On Thursday, Patrick blasted Phelan in a thread on X, formerly Twitter, for not just the all-but-certain death of a bill establishing education savings accounts for Texas families – but also for what Patrick called a “Texas-sized catch-and-release” bill.
Hours later, Phelan rebutted Patrick’s argument, saying the lieutenant governor was deflecting from the Senate’s “impotent response” to the “growing crisis at our border — a crisis demanding decisive action, not the ineffective strategies being peddled by the Senate.”
The Senate has yet to debate and pass House Bill 4, a controversial proposal that would allow for state and local police to start arresting undocumented migrants — which critics argue is a direct challenge to the federal government’s powers.
The latest disagreement means the third special session of 2023 will likely end with only one of three border security proposals reaching Abbott’s desk — likely guaranteeing a fourth special session.
The bill, authored by GOP Rep. David Spiller of Jacksboro, passed the House last week after a heated marathon floor session. It passed a Senate panel on Wednesday, but the Senate version did not include a portion of the legislation allowing state and local police to order unauthorized migrants to return to the country from which they entered.
Spiller disagrees with the removal of that provision. In a statement released Thursday afternoon, he did not attack Patrick for how he characterized his bill. He said Abbott amended the special session call to include his proposal.
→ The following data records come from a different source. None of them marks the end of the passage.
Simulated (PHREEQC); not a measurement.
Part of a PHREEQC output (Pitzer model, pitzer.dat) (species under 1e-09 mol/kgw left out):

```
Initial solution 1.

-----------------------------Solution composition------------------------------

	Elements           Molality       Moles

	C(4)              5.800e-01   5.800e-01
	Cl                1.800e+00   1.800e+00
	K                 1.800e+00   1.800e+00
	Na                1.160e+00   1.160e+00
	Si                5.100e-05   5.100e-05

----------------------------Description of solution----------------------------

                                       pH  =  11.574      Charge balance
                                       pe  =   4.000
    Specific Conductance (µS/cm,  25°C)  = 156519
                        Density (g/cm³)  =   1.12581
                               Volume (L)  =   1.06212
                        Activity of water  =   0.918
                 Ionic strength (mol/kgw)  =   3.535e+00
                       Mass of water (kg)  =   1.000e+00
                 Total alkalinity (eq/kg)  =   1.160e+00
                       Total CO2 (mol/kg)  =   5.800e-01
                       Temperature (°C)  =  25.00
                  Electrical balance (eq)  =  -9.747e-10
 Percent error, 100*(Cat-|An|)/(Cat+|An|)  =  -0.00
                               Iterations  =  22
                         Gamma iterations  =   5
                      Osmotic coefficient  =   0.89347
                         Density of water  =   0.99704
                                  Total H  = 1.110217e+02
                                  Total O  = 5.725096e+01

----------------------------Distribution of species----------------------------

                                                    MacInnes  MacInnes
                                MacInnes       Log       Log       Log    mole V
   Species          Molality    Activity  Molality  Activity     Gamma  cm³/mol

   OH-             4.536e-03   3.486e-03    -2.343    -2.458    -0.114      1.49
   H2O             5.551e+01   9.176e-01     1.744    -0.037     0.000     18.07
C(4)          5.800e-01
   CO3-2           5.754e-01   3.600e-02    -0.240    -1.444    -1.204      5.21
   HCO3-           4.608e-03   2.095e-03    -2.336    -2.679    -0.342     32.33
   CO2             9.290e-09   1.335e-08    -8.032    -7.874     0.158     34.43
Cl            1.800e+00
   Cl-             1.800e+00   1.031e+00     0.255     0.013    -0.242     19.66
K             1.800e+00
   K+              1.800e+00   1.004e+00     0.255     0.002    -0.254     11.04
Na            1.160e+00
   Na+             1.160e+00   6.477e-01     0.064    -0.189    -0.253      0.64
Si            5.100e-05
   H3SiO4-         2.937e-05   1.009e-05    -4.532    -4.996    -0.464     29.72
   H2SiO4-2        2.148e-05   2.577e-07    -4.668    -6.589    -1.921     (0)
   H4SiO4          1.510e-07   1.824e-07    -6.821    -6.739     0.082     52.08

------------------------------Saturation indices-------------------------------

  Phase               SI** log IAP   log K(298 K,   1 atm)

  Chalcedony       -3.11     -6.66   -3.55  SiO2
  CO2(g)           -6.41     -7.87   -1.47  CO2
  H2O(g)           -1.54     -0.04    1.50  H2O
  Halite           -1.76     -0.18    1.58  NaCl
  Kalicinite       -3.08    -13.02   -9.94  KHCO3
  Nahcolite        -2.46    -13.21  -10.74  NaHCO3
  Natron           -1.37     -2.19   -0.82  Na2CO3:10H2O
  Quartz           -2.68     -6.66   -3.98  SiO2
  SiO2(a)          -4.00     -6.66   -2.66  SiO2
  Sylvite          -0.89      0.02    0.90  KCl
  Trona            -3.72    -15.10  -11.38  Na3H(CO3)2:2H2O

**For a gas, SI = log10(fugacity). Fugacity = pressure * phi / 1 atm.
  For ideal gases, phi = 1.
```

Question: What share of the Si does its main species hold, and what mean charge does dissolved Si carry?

“This landmark border security legislation has been carefully crafted and designed with the Office of the Governor and, when passed, it will be the strongest in our nation,” Spiller said.
Democrats and immigration attorneys argue the proposal is unconstitutional as the federal government enforces immigration laws. They say the bill would lead to discrimination against Hispanic Texans.
Patrick vs. Phelan again
The back-and-forth between Phelan and Patrick started during the regular session when the House and Senate clashed over how to provide property tax cuts to homeowners and businesses. That dispute stretched into two special sessions and even saw Patrick attack Abbott publicly — a rarity.
The chambers reached an agreement in July and tempers seemed to cool. But then came the impeachment trial of Attorney General Ken Paxton. After the Senate acquitted Paxton of numerous impeachment articles that accused him of bribery and obstruction of justice, among other things, Patrick blasted Phelan and the House for impeaching Paxton in May.
Phelan hit back, saying the outcome in Paxton’s trial seemed to be predetermined. Hard-right activists, however, have sided with Patrick and have called on Phelan to resign. Same with Paxton and a few House members.
Thursday’s exchange only adds to the strained relationship.
“The Speaker is desperate to improve his border credentials with conservatives…,” Patrick posted on X.
Phelan blasted Patrick later for changing Spiller’s bill. The speaker said his chamber would stand by its proposal.
“We will not be lectured on border security by a Senate that has weakened our bill substantially and wants to further empower the federal government to turn migrants loose,” Phelan said in a statement Thursday.
Abbott has not commented on the animosity between Phelan and Patrick. The governor is in Israel to show solidarity with the Israelis. Abbott’s spokespeople did not respond to an email seeking comment Thursday.
The 30-day special session is set to end Nov. 7. Abbott asked lawmakers to pass several border security measures: one to increase the penalty on human smuggling, one for more border wall funding, Spiller’s bill, and any bills regarding Colony Ridge.
Of the border security bills Abbott asked the Legislature to pass, only one will reach his desk this session: a bill by Sen. Pete Flores of Lakeway that establishes a mandatory 10-year prison sentence for individuals who engage in human smuggling.